Here is what you are missing, Ben: the appetite for your brand of conservative governance is only about a quarter of your own party (which represents something like 45% of the general public). In other words, the appetite is quite small.

Because I don’t think they are wrong. They deserve better. They deserve a Congress that tackles the biggest policy problems facing the nation. And they deserve a president who knows that his or her job is not to “reign,” but to serve as commander-in-chief and to “faithfully execute” the laws – not to claim imperial powers to rewrite them with his pen and phone.

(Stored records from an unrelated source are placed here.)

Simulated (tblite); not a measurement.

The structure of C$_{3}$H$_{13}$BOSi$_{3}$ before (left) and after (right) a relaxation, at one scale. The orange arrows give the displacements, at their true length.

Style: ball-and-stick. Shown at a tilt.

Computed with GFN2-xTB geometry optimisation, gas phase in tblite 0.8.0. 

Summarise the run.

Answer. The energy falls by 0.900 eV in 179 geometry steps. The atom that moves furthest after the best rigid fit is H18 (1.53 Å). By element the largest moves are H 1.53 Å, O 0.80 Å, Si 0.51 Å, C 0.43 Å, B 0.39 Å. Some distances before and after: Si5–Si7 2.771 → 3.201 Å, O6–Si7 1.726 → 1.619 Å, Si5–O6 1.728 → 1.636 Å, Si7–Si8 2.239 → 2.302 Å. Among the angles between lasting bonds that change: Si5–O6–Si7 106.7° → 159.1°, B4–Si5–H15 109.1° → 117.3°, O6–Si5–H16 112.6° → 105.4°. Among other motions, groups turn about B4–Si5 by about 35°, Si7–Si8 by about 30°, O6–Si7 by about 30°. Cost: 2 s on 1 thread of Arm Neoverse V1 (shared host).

The sun is mostly set on the Platte River — and the kids need baths. So g’night.

Ben

The people do deserve better. They do deserve a Congress that tackles the biggest policy problems of the nation. But those issues are bigger than just the concerns of folks at a Wal-Mart in Fremont, Nebraska. The people of Flint and thousands of other towns need to get the lead out of their water systems. The people of Detroit and Lima need solutions to deindustrialization and urban decay. The people of Tucson need K-12 schools that function. The people of nearly every city, town, and rural community need their dams, roads, bridges, and levees repaired. I can go on and on. The problems of life in the 21st century are too large to be tackled by local and state government alone. They have proven to be utterly incapable of it– there is nothing preventing them from tackling these problems now other than a lack of funding, political will, and/or know-how. They have had ample time to address these issues and they do nothing. Your solution is to let the world burn. I find that insufficient. What the people of this nation deserve are politicians willing to work with one another to find solutions to the problems that vex our nation in morally and ethically just ways, not grandstanding twits who prioritize their needs and wants over those of the people.

The sun is rarely visible in Ohio– and I need a drink. So g’day.